German advances during the opening phases of Operation Barbarossa from 22 June 1941 to 25 August 1941 – public domain image map by the History Department of the US Military Academy
(6) ROMANIAN-SOVIET WAR
Now we come to the first of three active Axis combatants allied with Germany against the Soviet Union that, unlike the limited exceptions of Finland in the Winter War or Japan, were obviously subordinate to the German war effort and otherwise could not or did not fight the Soviets separately.
At first glance, it is somewhat surprising that Romania was first and foremost of these Axis combatants, given that Italy was Germany’s major ally in Europe. However, the primary theater of combat for Italy was always the Mediterranean, where Romania shared a border with the Soviet Union.
Indeed, the Romanian-Soviet border was a border across which Germany had ceded territorial concessions from Romania to the Soviet Union in the Nazi-Soviet Pact – the Romanian territory of Bessarabia, to which the Soviets also added Northern Bukovina and some islands in the Danube.
It was also a border across which Germany launched a major part of Operation Barbarossa, with Romania as allied combatant against the Soviets – both on land and in naval warfare on the Black Sea. And as combatant, Romania committed more troops to the Eastern Front than all of other Germany’s allies combined – with Romania apparently having the third largest Axis army in Europe (after Germany and Italy) and fourth largest in the world (after Japan as well).
Notably, like Italy and Japan, Romania switched sides from being on the Allied side in the First World War. Indeed, Britain had extended the same guarantee it made to Poland to Romania (and Greece) on 13 April 1939, prompted by the Italian invasion of Albania – such that Romania was effectively a potential ally to Britain until joining the Axis on 23 November 1940.

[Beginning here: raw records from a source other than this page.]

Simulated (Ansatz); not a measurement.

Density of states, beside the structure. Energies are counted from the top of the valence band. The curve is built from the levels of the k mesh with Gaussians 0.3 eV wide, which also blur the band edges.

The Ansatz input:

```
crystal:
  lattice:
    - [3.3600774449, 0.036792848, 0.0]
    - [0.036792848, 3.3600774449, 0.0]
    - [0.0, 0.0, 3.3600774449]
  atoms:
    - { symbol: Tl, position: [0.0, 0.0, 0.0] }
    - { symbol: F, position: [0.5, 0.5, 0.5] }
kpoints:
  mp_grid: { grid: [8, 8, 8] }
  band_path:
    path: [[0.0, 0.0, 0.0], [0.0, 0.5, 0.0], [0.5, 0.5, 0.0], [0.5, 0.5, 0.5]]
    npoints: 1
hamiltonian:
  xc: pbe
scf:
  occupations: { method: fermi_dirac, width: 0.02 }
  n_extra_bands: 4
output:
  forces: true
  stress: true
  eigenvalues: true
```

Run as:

Romania’s significance in the Nazi-Soviet war and indeed to Germany in the Second World War was not just its military contribution, but also (and probably even more so) its economic contribution – primarily its oil, which saw Romania bombed by the Allies in their strategic bombing offensive against Germany.
Ultimately, as the tide of war turned against Germany, the war came to Romania itself in what has been dubbed the Battle of Romania – where the Soviets defeated German and Romanian forces before Romania surrendered and defected to the Allies, declaring war against Germany after a Romanian royal coup d’etat against the fascist government of Antonescu.
As historian H.P. Willmott observed, the German Sixth Army, reconstituted after the destruction of its predecessor at Stalingrad, eerily found itself replaying that destruction – as it was encircled and destroyed for a second time by Soviet forces when Romanian resistance crumbled (as before on its flanks at Stalingrad).
Romania then committed a substantial number of troops – which suffered substantial casualties – as combatants allied with the Soviets against Germany, not that either prevented the Soviet occupation of and installation of a subordinate communist state in Romania.
(7) ITALIAN-SOVIET WAR
Not surprisingly, as Germany’s major ally and only other Axis claimant to great power status in Europe, however inflated, Italy was also an active combatant allied with Germany against the Soviet Union.
Italy initially committed an expeditionary army corps, subsequently expanded into an army, to Germany’s campaign against the Soviet Union. Both saw action in the southern part of the Eastern Front – most notoriously in the fighting around Stalingrad, where Italian forces covering the German flank at the Don River bore the full brunt of the Soviet offensive to encircle Stalingrad.
Historian H.P. Willmott observed that the Germans considered the Italians the best of their allied combatants on the Eastern Front, although the competition for that accolade was not particularly fierce.
Almost all Italian forces were withdrawn from the Nazi-Soviet war as Italy’s primary theater of operations in the Mediterranean loomed larger with the Allied threat to Italy itself. Ultimately, that saw Italy as the first of Germany’s Axis allied combatants to surrender and defect to the Allies in 1943, although even then some residual Italian forces remained in the Eastern Front (serving on behalf of Germany’s puppet government installed in Italy).
(8) HUNGARIAN-SOVIET WAR
Hungary is the last of what I identify as the substantial Axis combatants allied to and participating in the German war against the Soviet Union – the others being Finland, Romania and Italy. Bulgaria was an Axis ally of Germany, but it was a special case as it did not declare war against the Soviet Union and remained neutral in that part of the Second World War. There were other Axis combatants that fought alongside German forces against the Soviets, but they were either small – at a divisional level or so – or consisted of volunteer forces rather than official participation, or both.
Hungary is also notable enough for its own entry, as it was also the last of Germany’s Axis allies to remain allied with Germany – albeit not so much by its own choice but because it was the subject of Germany’s last successful military occupation of the war in Operation Margerethe.
As such, Hungary itself became one of the last battlefields of the Second World War in Europe, with German and Hungarian forces fighting against the Soviets there into 1945, most notably in the Siege of Budapest. While the Ardennes Offensive or Battle of the Bulge was famously the last substantial German counter-offensive of the war, Germany did launch counter-offensives after that – with the last one that could be described as major in Hungary, the Lake Balaton Offensive in an attempt to secure Germany’s last source of oil and to prevent the Soviets from advancing towards Vienna.